[dpdk-dev] [PATCH 1/4] ethdev: fix max Rx packet length

Andrew Rybchenko andrew.rybchenko at oktetlabs.ru
Tue Jul 13 14:47:31 CEST 2021


On 7/9/21 8:29 PM, Ferruh Yigit wrote:
> There is a confusion on setting max Rx packet length, this patch aims to
> clarify it.
> 
> 'rte_eth_dev_configure()' API accepts max Rx packet size via
> 'uint32_t max_rx_pkt_len' filed of the config struct 'struct
> rte_eth_conf'.
> 
> Also 'rte_eth_dev_set_mtu()' API can be used to set the MTU, and result
> stored into '(struct rte_eth_dev)->data->mtu'.
> 
> These two APIs are related but they work in a disconnected way, they
> store the set values in different variables which makes hard to figure
> out which one to use, also two different related method is confusing for
> the users.
> 
> Other issues causing confusion is:
> * maximum transmission unit (MTU) is payload of the Ethernet frame. And
>   'max_rx_pkt_len' is the size of the Ethernet frame. Difference is
>   Ethernet frame overhead, but this may be different from device to
>   device based on what device supports, like VLAN and QinQ.
> * 'max_rx_pkt_len' is only valid when application requested jumbo frame,
>   which adds additional confusion and some APIs and PMDs already
>   discards this documented behavior.
> * For the jumbo frame enabled case, 'max_rx_pkt_len' is an mandatory
>   field, this adds configuration complexity for application.
> 
> As solution, both APIs gets MTU as parameter, and both saves the result
> in same variable '(struct rte_eth_dev)->data->mtu'. For this
> 'max_rx_pkt_len' updated as 'mtu', and it is always valid independent
> from jumbo frame.
> 
> For 'rte_eth_dev_configure()', 'dev->data->dev_conf.rxmode.mtu' is user
> request and it should be used only within configure function and result
> should be stored to '(struct rte_eth_dev)->data->mtu'. After that point
> both application and PMD uses MTU from this variable.
> 
> When application doesn't provide an MTU during 'rte_eth_dev_configure()'
> default 'RTE_ETHER_MTU' value is used.
> 
> As additional clarification, MTU is used to configure the device for
> physical Rx/Tx limitation. Other related issue is size of the buffer to
> store Rx packets, many PMDs use mbuf data buffer size as Rx buffer size.
> And compares MTU against Rx buffer size to decide enabling scattered Rx
> or not, if PMD supports it. If scattered Rx is not supported by device,
> MTU bigger than Rx buffer size should fail.
> 

Do I understand correctly that target is 21.11?

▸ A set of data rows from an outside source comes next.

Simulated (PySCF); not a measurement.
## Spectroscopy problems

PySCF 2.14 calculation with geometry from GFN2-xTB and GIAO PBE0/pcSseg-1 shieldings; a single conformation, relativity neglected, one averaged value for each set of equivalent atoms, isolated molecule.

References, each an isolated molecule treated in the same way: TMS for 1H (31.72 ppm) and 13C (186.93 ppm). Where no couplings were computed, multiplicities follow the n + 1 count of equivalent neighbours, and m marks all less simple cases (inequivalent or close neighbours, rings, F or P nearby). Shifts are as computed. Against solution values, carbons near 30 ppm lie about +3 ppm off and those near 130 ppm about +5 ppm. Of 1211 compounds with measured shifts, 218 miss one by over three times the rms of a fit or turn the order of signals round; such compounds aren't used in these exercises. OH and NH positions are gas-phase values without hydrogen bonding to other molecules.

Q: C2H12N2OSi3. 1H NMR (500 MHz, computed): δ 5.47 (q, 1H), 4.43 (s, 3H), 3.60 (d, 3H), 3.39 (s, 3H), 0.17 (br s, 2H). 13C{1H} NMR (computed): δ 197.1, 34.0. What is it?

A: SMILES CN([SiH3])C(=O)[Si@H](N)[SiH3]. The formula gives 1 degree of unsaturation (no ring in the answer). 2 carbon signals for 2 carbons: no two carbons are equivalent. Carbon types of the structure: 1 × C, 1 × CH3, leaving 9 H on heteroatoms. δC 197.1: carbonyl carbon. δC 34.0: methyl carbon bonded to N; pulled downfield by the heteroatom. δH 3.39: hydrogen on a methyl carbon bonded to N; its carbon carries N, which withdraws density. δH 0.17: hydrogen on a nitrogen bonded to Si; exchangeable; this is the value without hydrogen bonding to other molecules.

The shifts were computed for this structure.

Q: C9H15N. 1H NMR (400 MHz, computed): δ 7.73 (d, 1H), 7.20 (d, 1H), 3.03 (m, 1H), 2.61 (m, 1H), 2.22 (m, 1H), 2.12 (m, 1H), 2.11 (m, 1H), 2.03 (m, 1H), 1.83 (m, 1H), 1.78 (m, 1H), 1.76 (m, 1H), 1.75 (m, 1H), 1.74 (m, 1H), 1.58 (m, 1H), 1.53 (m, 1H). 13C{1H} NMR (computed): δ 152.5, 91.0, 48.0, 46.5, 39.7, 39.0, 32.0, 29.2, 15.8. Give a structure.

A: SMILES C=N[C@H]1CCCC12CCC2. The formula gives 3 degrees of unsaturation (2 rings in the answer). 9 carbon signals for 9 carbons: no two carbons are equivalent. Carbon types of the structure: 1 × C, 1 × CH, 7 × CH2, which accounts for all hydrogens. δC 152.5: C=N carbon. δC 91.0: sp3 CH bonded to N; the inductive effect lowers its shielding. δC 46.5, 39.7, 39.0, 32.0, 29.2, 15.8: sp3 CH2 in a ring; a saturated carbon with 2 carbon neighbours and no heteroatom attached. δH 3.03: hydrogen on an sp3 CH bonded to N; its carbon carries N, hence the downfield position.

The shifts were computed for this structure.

Really huge work. Many thanks.

See my notes below.

> Signed-off-by: Ferruh Yigit <ferruh.yigit at intel.com>

[snip]

> diff --git a/app/test-eventdev/test_pipeline_common.c b/app/test-eventdev/test_pipeline_common.c
> index 6ee530d4cdc9..5fcea74b4d43 100644
> --- a/app/test-eventdev/test_pipeline_common.c
> +++ b/app/test-eventdev/test_pipeline_common.c
> @@ -197,8 +197,9 @@ pipeline_ethdev_setup(struct evt_test *test, struct evt_options *opt)
>  		return -EINVAL;
>  	}
>  
> -	port_conf.rxmode.max_rx_pkt_len = opt->max_pkt_sz;
> -	if (opt->max_pkt_sz > RTE_ETHER_MAX_LEN)
> +	port_conf.rxmode.mtu = opt->max_pkt_sz - RTE_ETHER_HDR_LEN -
> +		RTE_ETHER_CRC_LEN;

Subtract requires overflow check. May max_pkt_size be 0 or just
smaller that RTE_ETHER_HDR_LEN + RTE_ETHER_CRC_LEN?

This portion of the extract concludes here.